The Screen Actors Guild-American Federation of Television (SAG-AFTRA) turned down the “last, best and final” offer from the Alliance of Motion Picture and Television Producers (AMPTP) on Monday after taking the weekend to craft a response, extending the actors strike even deeper into November.
The SAG-AFTRA strike, which started on July 14th and has currently lasted 116 days, was at a standstill with the AMPTP for months and has been in negotiations with the studios since early October. Negotiations over better residual fees for streaming service programs, overall better pay, and strict regulation on the use of artificial intelligence have been slow to progress, mirroring the first several months of the largely concurrent WGA strike.
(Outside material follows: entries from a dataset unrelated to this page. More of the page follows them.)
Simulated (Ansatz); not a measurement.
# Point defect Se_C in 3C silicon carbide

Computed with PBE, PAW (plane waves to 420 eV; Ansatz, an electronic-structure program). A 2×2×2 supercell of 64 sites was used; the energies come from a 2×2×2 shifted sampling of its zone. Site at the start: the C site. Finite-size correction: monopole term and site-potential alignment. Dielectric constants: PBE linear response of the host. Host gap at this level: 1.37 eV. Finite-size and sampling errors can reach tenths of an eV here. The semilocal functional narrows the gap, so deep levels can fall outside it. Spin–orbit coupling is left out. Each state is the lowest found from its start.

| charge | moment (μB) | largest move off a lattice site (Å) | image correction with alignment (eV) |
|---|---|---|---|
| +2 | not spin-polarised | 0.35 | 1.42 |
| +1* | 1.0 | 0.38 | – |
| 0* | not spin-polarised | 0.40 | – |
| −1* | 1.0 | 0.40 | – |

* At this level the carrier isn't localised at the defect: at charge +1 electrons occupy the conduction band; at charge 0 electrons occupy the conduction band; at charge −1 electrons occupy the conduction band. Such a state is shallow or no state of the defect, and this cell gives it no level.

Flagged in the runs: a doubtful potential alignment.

A new agreement with the Writers Guild of America (WGA) last month, which ended the 146-day long WGA strike, had brought new hope for a quick end to the actors strike, with many experts saying that it could only take a week or so to settle. Talks officially began again on October 6th. However, while things looked promising at first, talks took a turn on October 11th when the actors union presented their latest proposal. Their new proposal included huge viewership bonuses for actors that would cost studios over $800 million a year as well as a 2% streaming revenue-sharing proposal that would give those funds to SAG-AFTRA members in the production. In addition, the union wanted a $1 set fee per subscriber and larger minimum wage increases.
The studios walked away, leaving the union fuming. After numerous inter-union proposals were shot down, talks between the sides restarted last week because of pressure from actors within the union. However, studios soon made it clear that an agreement needed to be made in the next week to salvage what remained of the fall schedule and all partially completed productions. On Saturday, the AMPTP gave their “last, best, and final” offer to the actors guild and made it clear that no more concessions were to be made. SAG-AFTRA leaders went into discussions, taking the rest off the weekend off to look after their final agreement.
Meanwhile, the rest of the union continued to put pressure on the studios. This included many top actors contacting studios and picketers keeping up lines and planning to continue all week, minus the Veterans Day holiday on Friday.
“The time has come for you to put pressure on the CEOs,” said Chelsea Schwartz, a SAG-AFTRA strike captain. “Call the studio heads. Shout at them on social media. Tell them to accept our deal. You can help us end this strike and save our profession! We’re stronger together!”
SAG-AFTRA Doesn’t Agree To Latest Offer
This led to SAG-AFTRA’s Monday announcement that the new offer was not accepted. While SAG-AFTRA didn’t go into details, they did mention that one of the sticking point continues to be AI usage.
This morning our negotiators formally responded to the AMPTP’s “Last, Best & Final” offer.
Please know every member of our TV/Theatrical Negotiating Committee is determined to secure the right deal and thereby bring this strike to an end responsibly. 1/2 pic.twitter.com/1PwqaoNXAJ
— SAG-AFTRA (@sagaftra) November 6, 2023
“There are several essential items on which we still do not have an agreement, including AI,” said the guild on Monday in a tweet. “We will keep you informed as events unfold.”
While both sides are expected to meet again in the coming days to hammer out the remaining points, labor experts noted on Monday that there is not likely any wiggle room left.
“SAG-AFTRA has continued to be difficult,” said Theresa Stevenson, an arbitrator in Michigan who has helped settled union disputes and strikes in the past. “The AMPTP, which is to have new negotiations with IATSE and other unions soon, wants this one out of the way ASAP. They have other unions to worry about, as well as the growing headache of lost billions between all the studios. And that’s not even getting into all the billions Los Angeles and California have lost in the local economy. The union just doesn’t care that they are destroying the livelihoods of so many people as long as they get their way.
“You know, you always see horns honking in support going by. It’s not the most scientific indicator of support, but it is the loudest. In Michigan, auto workers always had the honks, even during the strike earlier this fall. WGA had them too. SAG-AFTRA isn’t getting nearly as much.
“They didn’t forget to say that they were fighting for all members, including the ones who have to work two or three jobs. But the way they have been fighting for residuals makes them appear way out of touch, as that is just fighting for the top earners. And they are ignoring below the line workers. There was an article recently about an actor being lambasted by messages from crew members struggling. The studios are trying to get this done, so who do you think is responsible?
“This needs to get settled soon – everyone is running out of patience.”
Talks between studios and the union are expected to resume soon.